This is going to be personally for myself my fifth world cup and the memories keep flooding back. Arguing in Middle School with my friends about the teams at Germany 2006, the swell of pride seeing Adebayor lead Togo out into its first and so far only World Cup ever. In 2010 stressing over college applications as Africa Rising hit its peak with the South African World Cup. The Vuvuzelas! Being heartbroken and enraged at Ghana’s defeat to Suarez’s Hand of God.
Being kind of tuned out for Brazil 2014, watching it in a packed dorm room with the bros as we saw Brazil being annihilated by Germany, the massacre at the Maracana. Being in a beer garden in a park in NYC in 2018 as the glorious summer sun reflected over us to visions of Mbappe weaving through Argentinian players. The World Cup is personal styles of the past, past girlfriends, the people you were watching the games with, the delicious emotions you felt as you take it all in, its life at its most vivid present. Its quite a serious matter.
This World Cup has been very weird because in its run up it has offered debates and heated discussions over Qatar. It has become a geopolitical shambles as everyone offers hot takes on why this isn’t a moral world cup, or why that’s all bullshit. Western media smugness, accusations of racism from Qatar towards its attackers. Questions of migration and labour politics, and the whole fuss on how many construction workers have actually died. Debates about LGBTQ+ culture and alcohol. It is a true shame as I doubt America and Canada will face as deep a moral interrogation as Qatar has faced, a sign of the supremacy the West still enjoys in terms of sheer media power. I have offered my own interpretations on my twitter account,
This piece isn’t about that though, it doesn’t matter what I say as everyone has already made their mind up by this point anyway. There are five African teams playing in this World Cup, the last time it will ever have 32 teams. Come 2026, Africa may well have nine teams participating in a 48 team World Cup. Below I offer summarized takes on Africa’s representatives and how they will likely distinguish themselves. A hearty good luck to the valiant teams representing a football mad continent.
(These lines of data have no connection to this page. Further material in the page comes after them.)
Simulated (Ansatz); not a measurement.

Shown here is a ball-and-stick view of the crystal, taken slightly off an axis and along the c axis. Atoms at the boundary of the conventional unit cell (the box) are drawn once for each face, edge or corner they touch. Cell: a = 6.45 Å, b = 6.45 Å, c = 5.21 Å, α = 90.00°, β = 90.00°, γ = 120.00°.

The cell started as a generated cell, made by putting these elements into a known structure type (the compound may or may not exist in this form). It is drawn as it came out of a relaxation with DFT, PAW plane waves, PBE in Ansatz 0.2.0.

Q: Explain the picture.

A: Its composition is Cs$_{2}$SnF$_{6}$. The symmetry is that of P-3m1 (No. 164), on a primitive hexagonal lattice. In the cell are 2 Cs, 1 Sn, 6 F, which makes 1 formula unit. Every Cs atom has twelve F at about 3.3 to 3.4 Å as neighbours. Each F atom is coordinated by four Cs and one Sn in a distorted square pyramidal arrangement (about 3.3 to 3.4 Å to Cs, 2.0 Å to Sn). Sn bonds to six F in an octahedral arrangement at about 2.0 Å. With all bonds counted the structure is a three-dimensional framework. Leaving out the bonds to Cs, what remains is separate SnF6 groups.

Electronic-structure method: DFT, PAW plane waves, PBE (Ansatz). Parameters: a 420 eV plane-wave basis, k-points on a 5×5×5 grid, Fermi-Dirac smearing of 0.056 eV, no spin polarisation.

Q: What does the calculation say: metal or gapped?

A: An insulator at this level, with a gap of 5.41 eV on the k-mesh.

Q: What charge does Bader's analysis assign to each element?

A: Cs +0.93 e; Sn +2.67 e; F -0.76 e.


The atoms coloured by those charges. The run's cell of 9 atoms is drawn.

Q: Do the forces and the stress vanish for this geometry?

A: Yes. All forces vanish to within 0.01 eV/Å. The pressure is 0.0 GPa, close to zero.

Aliou Cisse, the celebrated manager of Senegal since 2015
Senegal is in Group A so any analysis has to include them rightly first. It also helps that they’re likely, even with Sadio Mane’s absence, Africa’s best team at this World Cup. Coached by Veteran Aliou Cisse, who was a part of that iconic 2002 Senegalese World Cup team that shocked France in the initial match and drove to the quarterfinals, Senegal is a team to fear. Senegal has gone from strength to strength the past few years. It lost the 2019 AFCON Final to Algeria in a heartbreaker, but come this year finally won its first AFCON title over Egypt, before proceeding to defeat Egypt in a two game series to clinch its qualification to Qatar as one of Africa’s five representatives. The expectations in Dakar are massive as a result, especially after Senegal narrowly failed to make the Round of 16 in 2018.
This is a very experienced squad, with its entire starting 11 playing in top European leagues. Sadio Mane was technically the leading outlet for the team, a gifted attacker who was often the focal point for the team’s goals and forward pressing. But even with his absence, Senegal has Edouard Mendy, Chelsea’s first string goalkeeper who ensures a strong presence between the sticks. In defense Koulibaly stands out as the headliner, and Senegal is a tough team to score against as a result.
Senegal’s first game will be against the Netherlands tomorrow and that will prove to be a tactical masterclass between Cisse and the Dutch manager Van Gaal. If Senegal wins or gets a draw in that game, its prospects for topping the group will be quite high as even without Mane it should have enough resources to deal with Qatar and Ecuador.
Tunisia’s squad is not one of the more hyped ones here but they could potentially play a surprise in a group that after France is pretty wide open between Tunisia, Denmark, and Australia. Tunisia like a growing amount of African states is now coached by a native Tunisian in Jalel Kadri, a journeyman manager with a penchant for securing promotions to the first division for Tunisian club teams.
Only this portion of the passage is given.